Money. It’s what makes the world go round.
We think about money a lot. We used to be bargain bin, after-Christmas-sale kind of girls. But then, during our crazy journey from college grads to nomadic travelers to clothing designers, we started tracking the money trail of fashion.
It changed our perspective completely. Now, after two years of living and breathing sustainable fashion, we can hardly remember what it’s like to buy something new, or make purchases without hemming and hawing.
But we wanted to know how other people shop. What’s important to them? How often do they think about the money trail of their purchase?
According to the US Census Bureau, the average American family spent $144 per month on clothing in 2009. But where does all of that money go? We created a diagram to trace the hands that touch a garment.
That’s a lot of hands, a lot of shipping, and a lot of activity for one t-shirt or one pair of jeans. And when we look closely at all of those steps, it’s hard not to ask,
“How can clothes possibly be so cheap?”
The average pair of jeans in America costs $34. But if we accounted for all of the environmental damage done along the way — emissions, processing, GMO seeds, pesticide-use — what would the cost really be?
How much would you pay to breathe clean air? Or drink clean water?
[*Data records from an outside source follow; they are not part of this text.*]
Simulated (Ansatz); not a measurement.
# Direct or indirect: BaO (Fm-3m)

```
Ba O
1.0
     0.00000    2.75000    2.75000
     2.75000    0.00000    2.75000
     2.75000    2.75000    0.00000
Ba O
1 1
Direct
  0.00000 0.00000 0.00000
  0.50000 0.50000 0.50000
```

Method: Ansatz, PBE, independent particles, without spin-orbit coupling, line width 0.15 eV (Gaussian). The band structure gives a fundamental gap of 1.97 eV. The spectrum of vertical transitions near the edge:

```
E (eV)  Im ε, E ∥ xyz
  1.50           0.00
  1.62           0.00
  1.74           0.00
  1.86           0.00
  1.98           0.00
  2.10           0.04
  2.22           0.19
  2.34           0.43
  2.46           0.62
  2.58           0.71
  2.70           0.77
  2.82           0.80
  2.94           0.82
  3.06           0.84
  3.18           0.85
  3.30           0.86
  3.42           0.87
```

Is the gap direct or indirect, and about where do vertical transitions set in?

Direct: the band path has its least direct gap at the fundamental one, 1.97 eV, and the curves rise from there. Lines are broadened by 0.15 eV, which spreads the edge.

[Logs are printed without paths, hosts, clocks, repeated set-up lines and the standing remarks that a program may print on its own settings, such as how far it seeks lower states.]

How much would you pay so that the people who make your clothes could breathe clean air and drink clean water?
A dollar extra? Two? Three?
We don’t have all the answers and we’re learning more about true cost and the trickle-down effect every day. What we do know, though, is that shopping isn’t some frivolous activity. Shopping is an investment in the world – and your investment represents the kind of world you want to live in.